Where honesty is not always the best policy - Monocolumn | Monocle

Monocolumn

A daily bulletin of news & opinion

12 March 2010

Is it possible to do business in Russia without paying bribes? The story of IKEA suggests it probably isn’t. The furniture giant, which has been a roaring success in Russia, has always made a very public stand against corruption in the country.

But lately things have been going wrong. IKEA has previously delayed store openings to fix problems with electricity, suppliers and so on when it might have been easier to just pay bribes. Last year, the company froze all its investments in the country in protest at the atmosphere of graft.

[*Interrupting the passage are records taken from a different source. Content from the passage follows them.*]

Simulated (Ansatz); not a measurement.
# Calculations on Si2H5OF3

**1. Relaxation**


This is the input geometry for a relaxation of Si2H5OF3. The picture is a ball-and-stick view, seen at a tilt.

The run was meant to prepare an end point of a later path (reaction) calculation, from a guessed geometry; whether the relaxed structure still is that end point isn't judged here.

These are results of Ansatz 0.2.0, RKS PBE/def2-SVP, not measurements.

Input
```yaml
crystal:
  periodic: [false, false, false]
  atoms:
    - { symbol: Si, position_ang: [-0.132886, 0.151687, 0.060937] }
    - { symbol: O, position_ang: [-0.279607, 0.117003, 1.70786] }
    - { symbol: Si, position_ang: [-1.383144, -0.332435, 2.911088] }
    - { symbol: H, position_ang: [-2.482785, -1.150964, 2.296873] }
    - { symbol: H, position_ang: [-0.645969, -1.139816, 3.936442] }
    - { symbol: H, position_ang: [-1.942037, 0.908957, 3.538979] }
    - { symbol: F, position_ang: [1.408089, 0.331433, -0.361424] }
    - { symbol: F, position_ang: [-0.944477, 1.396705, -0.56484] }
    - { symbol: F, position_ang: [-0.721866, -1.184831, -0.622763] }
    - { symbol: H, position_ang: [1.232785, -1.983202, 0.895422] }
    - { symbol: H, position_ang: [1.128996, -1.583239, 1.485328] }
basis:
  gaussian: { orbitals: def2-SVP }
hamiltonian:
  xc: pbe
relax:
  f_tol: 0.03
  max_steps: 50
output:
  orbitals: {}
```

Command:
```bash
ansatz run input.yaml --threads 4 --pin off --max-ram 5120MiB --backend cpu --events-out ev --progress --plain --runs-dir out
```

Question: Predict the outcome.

And yet, despite all this, the Swedish company had to fire two top officials last month – including its overall director for Central and Eastern Europe – for turning a blind eye to corruption.

Every small-business owner knows that greasing palms in Russia is obligatory if you want to get by. But what is perhaps more surprising is the expectancy that big western companies will also “go local” and pay bribes to survive and prosper in the Russian market.

“They all say they don’t pay bribes, which is usually technically true,” says a high-level western lawyer in the Russian capital. “However, most foreign firms have ‘consultancy agreements’ with various fixers who effectively deal with all the dodgy paperwork and bribes and then charge a ‘consultancy fee’.”

This is what appears to have happened in the case of IKEA. The company says it received information that a bribe had been paid by a contractor company in St Petersburg to ensure electricity supplies to its stores there were uninterrupted. To the company’s credit, instead of trying to cover up the incident, IKEA acted swiftly and ruthlessly, firing two top executives.

The Swedish company’s first director of Russian operations, Lennart Dahlgren, who left the company several years ago, is about to release a book detailing many of the challenges that he faced in the early years.

Excerpts of the book published in the Russian press provide a whole array of fascinating insights into attempted corruption, security service pressure and blackmail. His most damaging allegation involves Elena Baturina, the wife of Moscow’s powerful mayor, Yury Luzhkov. Baturina, a property and construction magnate, is the richest woman in Russia but has repeatedly denied that her fortunes are linked to her husband’s post.

IKEA was looking at one of her furniture factories as a potential supplier, says Dahlgren, and at one meeting, Baturina herself showed up.

“She burst into the room in the middle of a discussion, and without introducing herself said that if we want to buy from one of her factories, it must be on her conditions. The conditions turned out to be absurd and completely unacceptable. After, we were told that this disagreement put a stop to our negotiations with her husband to build an IKEA on Kutuzovsky Avenue.”

If true, this would confirm the widely held belief that corruption permeates Russian life from small-time officials right up to the very top. The Moscow mayor’s office claims the Kutuzovsky plans were rejected so as not to spoil the road’s architectural ensemble – not something that the mayoralty has traditionally been too bothered about.

The IKEA story goes to show that companies that make a stand against corruption in Russia have a very hard time of things, and explains why many companies prefer to take the “when in Rome” strategy.

“Not paying bribes puts you at a massive competitive disadvantage. In most sectors, it’s virtually impossible to do business here without them,” says the lawyer. “Most companies are more than happy to put profits over principle.”